Xinhua, May 15, 2014 Adjust font size:

The World Health Organization (WHO) on Thursday said the global life expectancy witnesses "large" gain for children born in 2012 than that born in 1990.

The report, titled "World health statistics 2014" and released by WHO, based on global averages, expected a girl who born in 2012 can live to around 73 years, and a boy to the age of 68.

The annual statistics report showed that low-income countries have made the greatest progress, with an average increase in life expectancy by 9 years from 1990 to 2012, higher than the global average increase level of six.

According to the report, Liberia saw a biggest 20-year life expectancy increase worldwide, followed by Ethiopia, Maldives, Cambodia.

"An important reason why global life expectancy has improved so much is that fewer children are dying before their fifth birthday," Margaret Chan, WHO director general said in a statement.

However, she warned that the major rich-poor divide still existed, people in high-income countries continued to have a much better chance of living longer than people in low-income countries.

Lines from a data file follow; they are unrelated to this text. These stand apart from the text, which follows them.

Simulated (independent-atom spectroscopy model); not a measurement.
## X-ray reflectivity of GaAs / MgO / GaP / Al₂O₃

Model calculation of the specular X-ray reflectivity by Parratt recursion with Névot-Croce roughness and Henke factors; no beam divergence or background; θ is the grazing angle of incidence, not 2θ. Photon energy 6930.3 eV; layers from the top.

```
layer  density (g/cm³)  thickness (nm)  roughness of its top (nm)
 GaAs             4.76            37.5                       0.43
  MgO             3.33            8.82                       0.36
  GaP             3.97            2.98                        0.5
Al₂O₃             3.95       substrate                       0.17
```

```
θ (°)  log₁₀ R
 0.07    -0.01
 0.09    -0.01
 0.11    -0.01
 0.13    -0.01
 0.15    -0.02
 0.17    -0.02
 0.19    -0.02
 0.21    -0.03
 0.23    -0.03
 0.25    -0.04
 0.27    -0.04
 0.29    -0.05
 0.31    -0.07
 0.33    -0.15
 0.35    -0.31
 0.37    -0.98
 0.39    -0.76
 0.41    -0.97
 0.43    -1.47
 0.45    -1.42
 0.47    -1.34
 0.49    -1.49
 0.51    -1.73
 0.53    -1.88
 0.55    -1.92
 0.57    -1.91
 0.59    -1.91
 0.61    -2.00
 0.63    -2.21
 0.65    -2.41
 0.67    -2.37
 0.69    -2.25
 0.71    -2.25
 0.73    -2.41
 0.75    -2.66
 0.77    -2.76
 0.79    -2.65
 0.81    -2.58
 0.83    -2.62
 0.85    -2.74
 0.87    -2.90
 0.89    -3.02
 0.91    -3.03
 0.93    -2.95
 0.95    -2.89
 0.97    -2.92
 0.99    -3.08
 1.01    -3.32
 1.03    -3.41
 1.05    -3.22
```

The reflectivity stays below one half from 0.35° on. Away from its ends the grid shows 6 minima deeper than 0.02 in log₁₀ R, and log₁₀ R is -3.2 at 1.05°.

Statistics showed a boy born in 2012 in a high-income country could expect to live to the age of around 76, 16 years longer than a boy born in a low-income country. For girls, a gap of 19 years separates life expectancy in high-income (82 years) and low-income countries (63 years).

From the country level, women in Japan have the longest life expectancy in the world at 87 years, followed by Spain, Switzerland and Singapore. Life expectancy among men is 80 years or more in nine countries, with the longest male life expectancy in Iceland, Switzerland and Australia.